That said, I had a great time, heard some good poets and drank 12-year old scotch from the bottle with the folk song Irish-ish sort of band that closed the evening.  From what I could tell, I am the darkest thing here as far as the eye can see; and that’s disconcerting sometimes.  I feel like as time goes by I should become accustomed more and more to being in these situations; but it’s actually happening differently.  The more that is the case, the more I become alarmed by the fact that in particular kinds of settings there are only particular kinds of people.  It simply underscores so much of the imbalance that I feel my life and my work have to address; but then it gets crazy and I wonder why I’m there all of a sudden (and I know why I’m there), but it feels almost like claustrophobia, like hyperventilation for a second; so I get up I get another beer, and I deal…
…so anyway I got a poem done last night and that’s a good thing.  I went back to some notes that were in my notebook from an exercise I had done and came up with this.  Seems like I’m going back to the well of ‘home’ a lot these days.  That’s comforting.  I know part of it is my having found out all this stuff about my family, but part of it I know  is that I’m finding myself at this crossroads of needing to figure out what next to do, in all things, and it is comforting to know that I can go back home; at least figuratively to work through much of this.  So I read it to LeslieAnn and Salome and Lynne and Marty last night and ended up with a bunch of edits from Marty, which included bringing back a part of another poem I’ve been working (unsuccessfully) on and so, this is the result so far…
To laugh at weaker boys (or at least the less sharp-tongued)

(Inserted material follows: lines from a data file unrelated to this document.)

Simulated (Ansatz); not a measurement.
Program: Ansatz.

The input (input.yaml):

  to kick ball till the moon rose
  or something vital bled – we lived
To wait like predator
  for the first note of a slow jam
  to grind ourselves into the wall
 with a pretty girl between us
 and make sure our boys were watching
We were tropical  suave  post-colonial  oil money niggahs
and we had to do well – in all things
  in school work
  in song
  in talking shit
  and especially in football
but it was only cool
if you made it seem effortless
we were sophisticates like that
looking for immortality in the tales of others
and most of our friends were still alive
To buy two sno-cone from George
   whose rickety cart parked outside
   the school each day
To have the cones stacked with extra syrup and condensed milk
To gather around the cart
  because George always had sensible shit to say
To follow that with the hottest  spiciest
  doubles from the doubles-man behind the cafeteria
  who built two multi-level homes
  off the profits from our purchases
To laugh at that irony
To pick on the faggot boys because we were still assholes
  and we knew that
To join the new dance-craze revolution
To stop traffic on Frederick Street
  just to see Doc, Scientist and Froggie
  spin on vinyl, pop-lock, head-stand
   electric-boogie, dead-man
To sit  on the steps
  of the downtown shopping plaza
  and stare at the beauty of our women
 To believe at sixteen
  that they were our women
To welcome satellite TV and music videos
  like it was God
  because who can see the future anyway
  It was 1984
and we were busy looking good
mimicking everything we saw
Gip would collect the ball on the outside
of his left foot  count the on-rushing defender’s footsteps
and slide the ball deftly through his legs
while looking the other way – effortless like that
Our bodies hadn’t begun to betray us yet
Kirk and Gregory and Rudy and Peter were still alive
Dave still had his legs
and the worst thing wasn’t  not doing well
only seeming   like you were trying too hard
Going to pack my bags.  Time to vote myself off this island.